Modelling and the identification of noise

Bruce Buchanan (buchanan@HOOKUP.NET)
Wed, 12 Mar 1997 10:45:48 -0500


Bruce Edmonds writes/asks (Mar 5):

>I am concerned with the identification of "noise" in patterns, derived
>from measurements of (for example) natural systems. A scientist may
>seek to model this pattern. In doing so she typically ascribes some
>part of the pattern to "noise", uses some technique to filter this out
>(or ascribe it away) and finds a model for the rest.
>
>The question is on what basis should she do this in the absence of other
>information about the nature of the source system? Is there any
>rational basis for such a task?
>
>If she does have information about the source system, exactly how should
>she use this in the identification of such "noise".

Gary Boyd makes the point that:
> Just as a sustem is in the mind of the the
> system modeller, so are its goals/desired states/process/...

Bruce E. responds (Mar 12):
>In the case I detailed there is no control over any of the pattern.
>Does that mean I have to call the whole pattern mere noise? What if the
>pattern was the Mona Lisa? ...my question is more specific ...
>"Given this goal (and the lack of other information
>about the originating process, is there any rational or principled
>approach to indentifying noise and/or modelling the pattern?".

In his book on The Origins of Knowledge and Imagination, Jacob Bronowski
sets out the basis for his view that the concepts of science, as based on
human perception, have the provisional nature of solutions to a
cryptogram. The solution teases out the elementary symbols - entities and
relationships - and constructs the most useful language to describe these.

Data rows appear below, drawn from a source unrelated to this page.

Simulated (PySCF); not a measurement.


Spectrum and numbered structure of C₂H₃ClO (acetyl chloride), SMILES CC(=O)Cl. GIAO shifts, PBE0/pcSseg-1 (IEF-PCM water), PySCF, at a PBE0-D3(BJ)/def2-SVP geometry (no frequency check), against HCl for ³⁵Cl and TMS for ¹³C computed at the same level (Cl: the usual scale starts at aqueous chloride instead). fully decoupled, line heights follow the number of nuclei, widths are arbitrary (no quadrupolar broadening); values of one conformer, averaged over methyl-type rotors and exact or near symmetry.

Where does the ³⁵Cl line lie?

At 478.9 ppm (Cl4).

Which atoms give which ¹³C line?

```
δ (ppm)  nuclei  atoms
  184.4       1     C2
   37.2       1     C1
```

People tend to polarize over the views that scientists simply discover what
is there, on the one hand, or that the results of analysis comprise a human
imaginative creation. Bronowski provides considerable evidence for his
view that creativity in art and science have deep commonalities, and there
are no definitive truths of ultimate reality we can know. Any decoding we
can make is provisional.

Applying this principle to Bruce E.'s question lends support to the
cybernetic perspective offered by Gary. It also leads to the answer that
there is indeed no *absolutely objective* principles or rational approach
to modelling patterns found in nature about which nothing is known. It is
precisely the task of scientific inquiry to try to ascertain patterns which
might be consensually validated, and seen as rational and objective to that
degree. Moreover, whether the *whole pattern* of possible intelligibility
is included within the sample selected for analysis cannot be known.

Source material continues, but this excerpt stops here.